Posted in security, f5, availability, silva, dnssec, management, DoS attack, malware, dns, cache poisoning by psilva on August 20th, 2013

DNS is one of the primary technologies enabling the Internet – translating the names people type into a browser into an IP address so the requested service can be found on the internet. It is one of the key elements in the network that delivers content and applications to the user.  If DNS goes down, most web applications will fail to function properly so it is critical to have a strong, secure and scalable DNS infrastructure.

A bunch of recent DNS outages show that while protecting the application from the typical SQLi, XSS and other OWASP Top 10 related risks is important, if DNS is not answering, those application hacks do not really matter since no one can get to the site anyway.

This month, 3 Dutch web hosting companies had their name servers altered by attackers.  They, according to articles, changed the various company's name servers to malicious servers hosted by the crooks.  They apparently managed to break into the national domain registrar, SIDN, to make the malicious change along with setting the Time to Live value to 24 hours.  This meant that any ISP that cached the bad information would continue to deliver the wrong address for the next day.  Among others, a large Dutch electronic retailer had to take down a bunch of servers that were delivering malware due to the breach but thousands of domains were affected.

This past June, the popular business social network LinkedIn was offline for at least a half a day due to a DNS issue.  The company claims that this was not due to criminal behavior but internal human error.  Somehow the main home page was redirected to a domain parking page which indicated the name was up for sale.

Also in June, DNSimple detected a DNS Amplification Attack on their network.  This is where an attacker attempts to use additional servers to 'amplify' the attack - small queries that turn into huge responses.  Instead of allowing the bounce, DNSimple tried to absorb the attack by blocking some IP addresses but ultimately at some point, all the name servers were no longer responding.  All hands to respond.  In their incident report, they noted that their current DNS server implementation allowed ANY queries on UDP to pass through and attempted to respond to them, albeit with the TC (truncation) bit set. In addition, the overhead created by their ALIAS resolution system was also a factor, especially with ALIAS records pointing to other records within DNSimple.  With some adjustments they hope to mitigate this from happening again.

There were a few others of note, In June, Network Solutions had its DNS servers hijacked and reconfigured to a malicious website after it botched efforts to thwart a DDoS attack.  The Spamhaus Project was nailed by a DNS DDoS attack.  And last week, a reported vulnerability in the BIND DNS software could give an attacker the ability to easily and reliably control queried name servers.

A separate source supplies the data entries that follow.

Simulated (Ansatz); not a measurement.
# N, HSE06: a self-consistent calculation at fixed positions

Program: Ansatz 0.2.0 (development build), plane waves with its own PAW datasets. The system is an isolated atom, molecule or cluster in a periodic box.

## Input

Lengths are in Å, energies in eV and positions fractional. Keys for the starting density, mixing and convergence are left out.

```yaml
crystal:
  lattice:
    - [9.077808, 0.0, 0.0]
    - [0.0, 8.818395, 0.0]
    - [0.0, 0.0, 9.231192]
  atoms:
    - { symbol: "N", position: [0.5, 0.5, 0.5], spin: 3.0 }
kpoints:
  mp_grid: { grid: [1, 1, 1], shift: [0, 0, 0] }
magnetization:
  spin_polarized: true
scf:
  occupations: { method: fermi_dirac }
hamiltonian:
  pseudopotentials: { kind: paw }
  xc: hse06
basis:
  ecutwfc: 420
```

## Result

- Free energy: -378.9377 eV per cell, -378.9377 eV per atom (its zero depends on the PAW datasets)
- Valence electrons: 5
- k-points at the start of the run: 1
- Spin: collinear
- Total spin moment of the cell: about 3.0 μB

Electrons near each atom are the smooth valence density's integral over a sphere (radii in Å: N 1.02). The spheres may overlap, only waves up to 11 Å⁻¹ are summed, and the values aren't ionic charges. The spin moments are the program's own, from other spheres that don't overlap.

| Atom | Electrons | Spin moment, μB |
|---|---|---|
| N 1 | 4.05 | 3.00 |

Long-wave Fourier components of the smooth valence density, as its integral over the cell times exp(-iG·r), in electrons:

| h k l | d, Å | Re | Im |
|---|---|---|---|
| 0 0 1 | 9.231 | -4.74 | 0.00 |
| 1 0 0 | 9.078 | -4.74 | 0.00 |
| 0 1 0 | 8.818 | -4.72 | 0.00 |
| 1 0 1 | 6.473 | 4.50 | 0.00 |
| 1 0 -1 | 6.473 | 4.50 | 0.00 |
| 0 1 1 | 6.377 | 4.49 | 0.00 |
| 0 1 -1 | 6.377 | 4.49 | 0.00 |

We rely on DNS for almost every interaction we have with web applications.  It helps us find our favorite e-tailer, social network, travel, news, gaming or entertainment site along with potentially finding our work related resources when we are mobile.  For organizations, it helps direct and bring people to your content.  Without it, our letter managed mind would have to start remembering a bunch of numbers.  Imagine how much you'd use the internet if you had to remember dozens of number combinations to do anything.  I bet the growth, the internet of everything, would come to a screeching halt.